Section 11001(l) of the Health and Safety Code defines as a narcotic ‘all parts of the plant of the genus Lophophora whether growing or otherwise; the buttons thereof, the alkaloids extracted from any such plant; and every compound, salt, derivative, mixture or preparation of such plant.’ The information was in the terms of the statute except for the addition of the words ‘also knwn as Peyote.’ The definition of ‘narcotics' contains numerous chemical and botanical terms. The laws are replete with Latin terms that have been adopted as a part of the English language. It is unnecessary to mention instances in which adoption has been preferred to the devising of definitions expressed in English words more commonly used and understood.

We look first to the dictionaries to ascertain whether a given word is recognized as a part of the English language. Although that may not always be an infallible test it is, in the present case, a satisfactory one. ‘Lophophora’ is defined in Webster's New International Dictionary, Second Edition, Unabridged: ‘A genus of spineless cacti, family Cactaceae, having as the only known species the mescal (L. Williamsii).’ ‘Peyote’ is defined: ‘A stimulant drug from mescal buttons.’ The latter term is recognized in section 11530 of the Health and Safety Code as a common name of ‘the geni of the Lophophora.’ In using the words ‘Genus Lophophora’ in section 11001 the legislature did not depart from the use of the English language; it recognized them as words that had been adopted as a part of that language. The requirement that legislative acts shall be written in the English language does not forbid the use of Latin words. If a Latin word has been in common use and carried in the English dictionaries for many years, with a sure and settled meaning, it is proper for the legislature to put it into a statute. It may have no English equivalent, or no convenient one, but this would not bar its use. The laws relating to habeas corpus are in the English language, and so is section 11001 (l) of the Health and Safety Code.

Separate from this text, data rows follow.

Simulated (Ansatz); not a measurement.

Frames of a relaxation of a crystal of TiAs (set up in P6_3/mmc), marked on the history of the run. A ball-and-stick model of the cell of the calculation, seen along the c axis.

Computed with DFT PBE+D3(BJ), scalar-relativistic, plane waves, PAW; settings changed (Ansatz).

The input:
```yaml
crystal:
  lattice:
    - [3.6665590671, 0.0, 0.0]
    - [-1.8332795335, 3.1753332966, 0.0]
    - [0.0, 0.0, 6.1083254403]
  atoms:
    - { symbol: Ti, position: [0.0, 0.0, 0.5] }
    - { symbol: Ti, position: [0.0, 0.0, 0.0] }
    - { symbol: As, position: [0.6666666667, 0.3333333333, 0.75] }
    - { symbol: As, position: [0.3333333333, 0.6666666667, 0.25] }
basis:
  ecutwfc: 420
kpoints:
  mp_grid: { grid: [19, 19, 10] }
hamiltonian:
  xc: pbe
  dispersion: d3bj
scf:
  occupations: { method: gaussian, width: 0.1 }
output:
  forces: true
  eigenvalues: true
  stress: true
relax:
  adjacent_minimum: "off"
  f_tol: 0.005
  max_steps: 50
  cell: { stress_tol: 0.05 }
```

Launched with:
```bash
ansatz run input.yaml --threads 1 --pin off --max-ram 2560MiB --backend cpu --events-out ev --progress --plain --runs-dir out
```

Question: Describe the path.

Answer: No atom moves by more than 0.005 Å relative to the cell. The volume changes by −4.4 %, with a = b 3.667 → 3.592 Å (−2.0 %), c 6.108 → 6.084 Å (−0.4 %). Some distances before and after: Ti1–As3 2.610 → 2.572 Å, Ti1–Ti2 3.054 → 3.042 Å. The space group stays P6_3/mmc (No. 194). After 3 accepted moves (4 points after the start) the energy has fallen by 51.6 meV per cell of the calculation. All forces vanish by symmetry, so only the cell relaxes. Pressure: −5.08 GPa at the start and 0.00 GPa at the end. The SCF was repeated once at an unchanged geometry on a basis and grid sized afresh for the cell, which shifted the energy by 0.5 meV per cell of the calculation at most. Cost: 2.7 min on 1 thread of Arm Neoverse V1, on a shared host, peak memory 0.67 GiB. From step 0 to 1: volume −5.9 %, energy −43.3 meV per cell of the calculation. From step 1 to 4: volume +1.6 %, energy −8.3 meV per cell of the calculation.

The second argument is that ‘Any person who is told that he is prohibited from possessing the genus Lophothora would undoubtedly laugh since he could not possibly know what the genus lophophora was.’ Appellants expressly concede ‘that ‘peyote’ is a word commonly known in the west and south west, citing People v. Beesly, 119 Cal.App. 82, at p[age]. 88 [6 P.2d 114, 970].' It is also conceded by appellants that if the statute used the word ‘peyote’ this ‘would be enough to inform any person what the prohibited offense was.’ If appellants, as they concede, knew what peyote is and were interested to ascertain whether its possession was unlawful they could have done what their counsel have done, namely, consult the dictionaries and the Health and Safety Code and thereby have become sufficiently informed that it was Lophophora and that they should leave it alone.

It is no defense to the charge of possession of a narcotic plant that the possessor does not know that its possession is forbidden. Appellants do not deny that they knew they had peyote in their possession and that it had narcotic properties. Their contentions are wholly without merit.

The judgments and orders are affirmed.

SHINN, Presiding Justice.

PARKER WOOD, J., concurs. VALLEÉ, J., dissents.